18th November 2005, 01:45 PM
Quote:quote:It ought to be at least a given surely that RAOs pay the 'average' archaeological wage
Maybe so, and I would like to see RAOs paying more. But you can't specify an average; as soon as you say that RAOs have to pay the industry average, some of them would have to increase their wages - so the average would go up - so they would have to increase again - and so on ad infinitum. The maths doesn't work!
If you just specify what the industry average should be, how do you enforce that against an individual company? An average must mean that roughly the same number of people are paid less than the figure as are paid more. Any individual company could pay as low as it likes.
All that you can actually specify is the minimum that is acceptable. That does not mean that you recommend that those are the wage levels actually applied - just that you are open to disciplinary action if you pay less.

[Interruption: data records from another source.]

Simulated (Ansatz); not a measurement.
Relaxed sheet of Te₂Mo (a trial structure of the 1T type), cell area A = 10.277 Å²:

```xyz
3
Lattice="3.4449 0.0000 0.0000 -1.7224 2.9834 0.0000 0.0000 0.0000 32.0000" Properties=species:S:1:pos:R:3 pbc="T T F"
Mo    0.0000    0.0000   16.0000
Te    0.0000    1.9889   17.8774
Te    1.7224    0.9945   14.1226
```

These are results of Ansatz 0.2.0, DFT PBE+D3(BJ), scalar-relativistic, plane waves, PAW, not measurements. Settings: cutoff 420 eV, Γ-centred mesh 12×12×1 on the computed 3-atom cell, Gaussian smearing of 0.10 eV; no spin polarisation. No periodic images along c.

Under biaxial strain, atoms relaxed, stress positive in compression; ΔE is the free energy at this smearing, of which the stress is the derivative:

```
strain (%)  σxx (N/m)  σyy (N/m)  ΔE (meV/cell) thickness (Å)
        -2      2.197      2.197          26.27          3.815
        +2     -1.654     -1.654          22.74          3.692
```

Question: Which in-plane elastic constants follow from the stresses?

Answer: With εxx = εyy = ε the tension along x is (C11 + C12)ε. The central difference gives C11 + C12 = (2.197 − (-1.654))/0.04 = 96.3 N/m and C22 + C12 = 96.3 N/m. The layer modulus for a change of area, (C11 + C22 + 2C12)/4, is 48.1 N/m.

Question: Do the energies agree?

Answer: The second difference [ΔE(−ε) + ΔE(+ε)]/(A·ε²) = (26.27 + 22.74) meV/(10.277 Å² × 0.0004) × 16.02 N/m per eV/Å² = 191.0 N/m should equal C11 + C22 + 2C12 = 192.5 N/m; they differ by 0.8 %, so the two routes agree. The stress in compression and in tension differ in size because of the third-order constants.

I am not familiar with the details, but as I understand it the IFA did not arrive at their minima out of the blue. I believe that they are related to Local Government pay scales, because that relates to the biggest single block of archaeological employers. I think the reasoning was that if the minima were higher, no local authority employers could join, because they are not able to pay above the scale. However, linking them to those levels does exclude organisations (there used to be quite a few, don't know about now) who paid less than the local government scales.
We could debate whether it is really appropriate for that local government link to be maintained, and I am not 100% sure whether it still is. Certainly the majority of local authority units are now self-financing, profit-making organisations, not a public service.